THE POWER OF EIGHT – Sedrah Shmini, Lev.9 – by Rabbi Baruch Cohon
It happened on the eighth day. Following the seven days of consecration for Aaron and his sons the priests, they had to bring an offering into the newly dedicated Tabernacle in the desert. What’s so special about the eighth day?
We tend to think of 7 as a sacred number. Seven Biblical days of creation, seven days of the week, seven heavens, etc. But 8 has its own power. Remember the one-day jar of sacred oil that miraculously burned for eight days for the Maccabees, giving us the 8 days of Hanukkah. Of course Succoth is a seven-day holiday, but the 8th day is an occasion of its own called Shmini Atzeret – the Eighth Day Assembly, when we observe the change of seasons and pray for rain and mark our memories of loved ones. And it is on the eighth day of a Jewish boy’s life that he enters the Covenant of Abraham. In fact, the Kli Yokorcommentary points out that if that boy’s 8th day happens to coincide with a Sabbath (each week’s number 7), the Bris takes precedence.

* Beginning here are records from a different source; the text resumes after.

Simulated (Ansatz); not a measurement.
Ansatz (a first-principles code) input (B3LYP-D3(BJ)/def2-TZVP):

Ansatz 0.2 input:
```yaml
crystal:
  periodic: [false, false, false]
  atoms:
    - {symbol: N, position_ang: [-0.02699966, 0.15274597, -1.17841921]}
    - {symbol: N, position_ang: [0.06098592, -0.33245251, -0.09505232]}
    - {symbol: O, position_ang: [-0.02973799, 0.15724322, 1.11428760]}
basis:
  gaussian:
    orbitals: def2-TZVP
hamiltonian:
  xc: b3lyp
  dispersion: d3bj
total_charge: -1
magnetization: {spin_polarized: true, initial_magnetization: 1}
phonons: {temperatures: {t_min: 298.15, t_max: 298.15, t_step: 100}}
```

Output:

You might say other numbers have their own power. They do. Seated around the Seder table we sang “Who Knows One – Echad Mee Yodeya?” –singling out each number for its own significance. This week let’s acknowledge number 8. The commentary stresses that only on the 8th day of dedication of the Tabernacle were our ancestors expecting to witness the glory of G-d. Why on this particular day? Because the 8th day has special sanctity. Quoting the Midrash, the Kli Yokor commentator points out that the Torah repeatedly praises Moses with the word “az – then.” Az is spelled with the letter Aleph (numerical value of 1) and Zayin (numerically 7), referring to verses like “Then I came to speak in Your name,” or “Then Moses sang,” etc. So he continues: “The 1 habitually rides on the other 7, and confirms Divine sovereignty over the 7 traveling stars (a classic name for the 7 luminaries that were presumed to orbit the earth) and over all that existed after the 7 days of creation. Therefore G-d’s presence appeared to them exactly on this day because it was the 8th. That is why the offering would be accepted only from this day on. This number is His alone.”
If you happen to be the 8th child in your family , as my father was, or if this week you celebrate your 8th wedding anniversary, an extra Mazel Tov to you for Sedrah Shmini! Appreciate number 8.